From the moment that she flagged down a lorry on an outback highway three years ago, sobbing and hysterical, Ms Lees has been the object of widespread fascination.
The extraordinary tale that she recounted to police, of being ambushed by a gunman who apparently shot her boyfriend, Peter Falconio, and then stalked her for hours, was only heightened by her refusal to tell her story in public.
Ms Lees - who spurned media requests, apart from an innocuous television interview - was vilified for her cold demeanour. There was speculation that she might have killed Mr Falconio; later, there remained the suspicion that the 30-year-old British tourist had something to hide.
So when stepped into the spotlight at a court in Darwin, the sense of anticipation was intense.
The appetite for a sensational revelation was sated when, after a week of legal argument, Ms Lees resumed her evidence last week at the committal hearing for Bradley Murdoch, an Australian mechanic charged with murdering Mr Falconio. Under cross-examination, she admitted to a secret affair. The sharp intake of breath in court was echoed in living rooms across Britain and Australia.

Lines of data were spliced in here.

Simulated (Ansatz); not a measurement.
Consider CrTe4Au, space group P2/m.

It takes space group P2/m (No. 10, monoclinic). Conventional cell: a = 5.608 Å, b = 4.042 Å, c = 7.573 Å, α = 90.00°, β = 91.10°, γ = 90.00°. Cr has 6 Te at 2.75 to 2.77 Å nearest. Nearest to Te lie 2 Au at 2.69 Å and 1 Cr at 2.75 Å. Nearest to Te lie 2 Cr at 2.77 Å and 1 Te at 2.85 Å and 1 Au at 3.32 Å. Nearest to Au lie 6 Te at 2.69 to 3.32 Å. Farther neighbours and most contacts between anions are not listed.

The secret lover, it has emerged, was Nick Riley, a British backpacker, whom Ms Lees met through a colleague at a Sydney bookstore.
The Sydney Morning Herald reported yesterday that, during their month-long liaison, Ms Lees met Mr Riley every Thursday evening in a Sydney pub where a group of young Britons would congregate.
The disclosure came only after repeated probing by Mr Murdoch's defence lawyer, Grant Algie. Mr Algie asked her about a secret email account that she allegedly used to correspond with a man in Sydney called Nick. The court heard that she gave him the pseudonym Steph.
Ms Lees, from Huddersfield, West Yorkshire, initially denied knowing "Steph". Questioned further, she admitted that "Steph" was "Nick", whom she described as "a friend in Sydney". Yes, she had exchanged emails with him, but she had not had a relationship with him.
The next day, she changed her story. Asked again if she had had a sexual relationship with Nick, Ms Lees replied: "I'm going to answer 'yes', but I wouldn't class it as an affair or a relationship." She also conceded that she had corresponded with Nick after Mr Falconio's death.
These admissions, and the subsequent media frenzy, must have been agonising for Ms Lees, who has always guarded her privacy. Certainly, her demeanour in the witness box changed. Initially calm and composed, she bowed her head after confessing to the affair.
The reaction of Mr Falconio's brother, Paul, was intriguing. Paul, who had sat at the front of the jury box throughout the hearing, moved to the body of the court during Ms Lees's cross-examination. It is not clear whether he knew about the secret liaison. After her evidence, he returned to the front of the jury box.
Ms Lees dodged journalists when her flight from Australia to Britain touched down yesterday. But the revelations will ensure that Ms Lees will continue to be pursued by the press.
There are echoes of Lindy Chamerlain's relationship with the media. Ms Chamberlain, convicted in 1982 of murdering her baby Azaria at Ayer's Rock in 1980, was considered unemotional in the witness stand and endured a media-led witch hunt. A Royal Commission found her innocent in 1997 and her convictions were quashed in 1998. Ms Chamberlain maintains a dingo took her baby.
Questions remain of Ms Lees. Were her disclosures - that she had an affair, and that she occasionally took drugs - really that sensational? Many young people take drugs from time to time. It is not uncommon for people in long-term relationships to experiment with other partners. And has Ms Lees's credibility as chief prosecution witness been damaged?
It will be up to magistrate Alasdair McGregor, who has the task of determining whether to send Mr Murdoch to trial, to decide.